Gravity… in space
On your way to Mars to study its gravitational forces, you notice that a strange sensor has been lit on the control room dashboard and the alarm has been set off. A doorway has been compromised by aliens who were trying to enter the spaceship. Before you realize, the aliens are pirating the spaceship leading it on the same path as a comet which is about to cross your path and cause the biggest explosion ever recorded, destroying the Milky Way. The aerospace engineers who constructed the spaceship methodically hid a number of puzzles and riddles around the spacecraft for a case of emergency such as this. The puzzles, once solved, reveal a top-secret code, which will enable you to retain control of the spaceship through your phone and instantly release a lethal substance that kills all alien forms of life within the spaceship. To get this code, one must be perfectly equipped to understand Newtonian physics and be familiar with the notions of gravity. Can you make it on time? The comet will cross your path in 50 minutes.
Isaac Newton
Sir Isaac Newton was an English mathematician, physicist, astronomer, theologian and author. His infamous scientific discoveries make him of the most influential scientists of all time.

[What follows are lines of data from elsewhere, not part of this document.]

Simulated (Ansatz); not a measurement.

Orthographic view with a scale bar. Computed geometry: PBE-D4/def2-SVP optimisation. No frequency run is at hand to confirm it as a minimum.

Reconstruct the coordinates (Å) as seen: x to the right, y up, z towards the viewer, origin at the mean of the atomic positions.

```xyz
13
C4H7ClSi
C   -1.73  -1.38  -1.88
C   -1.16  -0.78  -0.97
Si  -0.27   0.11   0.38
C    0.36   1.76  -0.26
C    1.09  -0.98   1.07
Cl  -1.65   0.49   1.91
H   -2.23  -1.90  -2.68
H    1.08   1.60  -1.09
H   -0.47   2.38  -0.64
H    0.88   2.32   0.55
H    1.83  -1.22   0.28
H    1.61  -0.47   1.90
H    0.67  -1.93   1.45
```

Isaac Newton was in 1643 in England. When he attended Trinity College in Cambridge University in 1661, where he discovered the generalized binomial theorem and began to develop a mathematical theory that later became known as calculus. He also discovered Newton’s identities, Newton’s method, classified cubic plane curves, made substantial contributions to the theory of finite differences, and was the first to use fractional indices and to employ coordinate geometry to derive solutions to Diophantine equations. Later on, he worked on mechanics, publishing the three universal laws of motion in 1687, laying the foundation for classical mechanics. These contributed to many advances during the Industrial Revolution and were not improved for more than 200 years. He also recognized the deviation of the Sun from the center of gravity of the Solar System. Additionally, Newton found 72 out of 78 species of cubic curves and categorized them into 4 types. He also built the first practical reflecting telescope and he used his description of gravity to derive Kepler’s laws of planetary motion, account for tides, the trajectories of comets and the precession of the equinoxes.